Wed | Jan 16, 2019

Defining moment for America

Published:Friday | December 19, 2014 | 12:00 AM

NOT SINCE Richard Nixon's trip to China in '72 - the declaration of wars by the two Bushes and Nixon's withdrawal from Vietnam notwithstanding - has an American president made so dramatic a foreign policy move than Barack Obama's announcement of the re-establishment of diplomatic relations with Cuba and other efforts to normalise relations with the Caribbean island.

The point is, far more than its substance, Cuba is emotive to America. Which explains why, for more than half a century, Washington has not had formal diplomatic relations with Havana and has maintained a trade embargo against the Caribbean country long after the irrelevance of the project was apparent to everyone but for a handful of hard-line Cuban Americans holed up in Miami's Little Havana.

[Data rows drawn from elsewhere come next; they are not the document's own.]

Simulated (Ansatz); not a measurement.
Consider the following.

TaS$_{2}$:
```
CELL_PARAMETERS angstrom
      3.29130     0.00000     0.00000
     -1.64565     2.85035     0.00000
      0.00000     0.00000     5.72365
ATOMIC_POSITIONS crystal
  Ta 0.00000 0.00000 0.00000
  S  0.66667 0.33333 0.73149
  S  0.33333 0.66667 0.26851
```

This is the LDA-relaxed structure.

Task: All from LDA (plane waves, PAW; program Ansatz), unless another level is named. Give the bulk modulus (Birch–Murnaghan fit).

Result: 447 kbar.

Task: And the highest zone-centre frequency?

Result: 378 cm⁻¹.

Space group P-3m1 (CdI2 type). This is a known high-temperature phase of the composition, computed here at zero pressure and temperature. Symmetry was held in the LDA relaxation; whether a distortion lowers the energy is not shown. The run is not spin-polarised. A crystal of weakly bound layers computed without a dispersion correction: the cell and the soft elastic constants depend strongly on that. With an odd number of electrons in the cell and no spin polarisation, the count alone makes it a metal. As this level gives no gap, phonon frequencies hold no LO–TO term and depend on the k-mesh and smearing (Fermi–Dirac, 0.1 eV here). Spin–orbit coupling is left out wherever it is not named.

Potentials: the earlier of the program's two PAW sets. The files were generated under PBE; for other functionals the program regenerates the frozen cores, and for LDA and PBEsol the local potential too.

The logic of this decision apart, significant factors are likely to have helped to propel Mr Obama. First, the majority of Americans don't support the embargo, as is the case with upwards of 60 per cent of young Cuban-Americans. Second, Mr Obama is ineligible for re-election, so he has less need to be overly concerned with the sensitivities of the Little Havana crowd.


But more critical is the logic. As this newspaper has argued, and Mr Obama observed in his speech on Wednesday, the 50 years of attempting to treat Cuba as a hemispheric pariah "have shown that isolation has not worked". Fidel Castro survived 10 US presidents, and his brother, Ra?l Castro, still presides over a communist government whose collapse the trade embargo and isolation were intended to foment.

Moreover, what the Cubans call 'the blockade' is a good insulation for the Cuban government against criticisms of domestic human-rights violations and its inability to lift living standards.

At the same time, America's continued isolation of Cuba nearly a quarter of a century after the end of the Cold War helped engender an atmosphere of unease with its hemispheric partners. Regional countries are wary of the genuineness of Washington's embrace when America refuses to acknowledge a member of a family who may have been prodigal but has since returned.

Indeed, that posture makes no sense in the context of the deep economic ties that America has had with China over the past 40 years, although the communists remain in power in Beijing. The communists also still run Vietnam, with which relations have long been normalised.


What Mr Obama is doing through executive action - providing the green light for the establishment of embassies, further easing travel restrictions, and enhancing private financial transactions - is substantial but won't translate to a complete end of the embargo. Much remains in the province of Congress, whose members, hopefully, can escape the emotion of the ageing hard-liners of Little Havana and engage the logic of change.

They should appreciate, too, that Mr Obama's shift gives America greater leverage beyond its own muscle. Washington will now have increased moral authority to request that its friends in the region, including Jamaica and the rest of the Caribbean Community (CARICOM) who have good relations with Cuba, urge Havana to embrace the values of human rights and democracy they cherish and live by.

From a historical perspective, Mr Obama's Cuba policy will be a defining legacy for his presidency and the United States.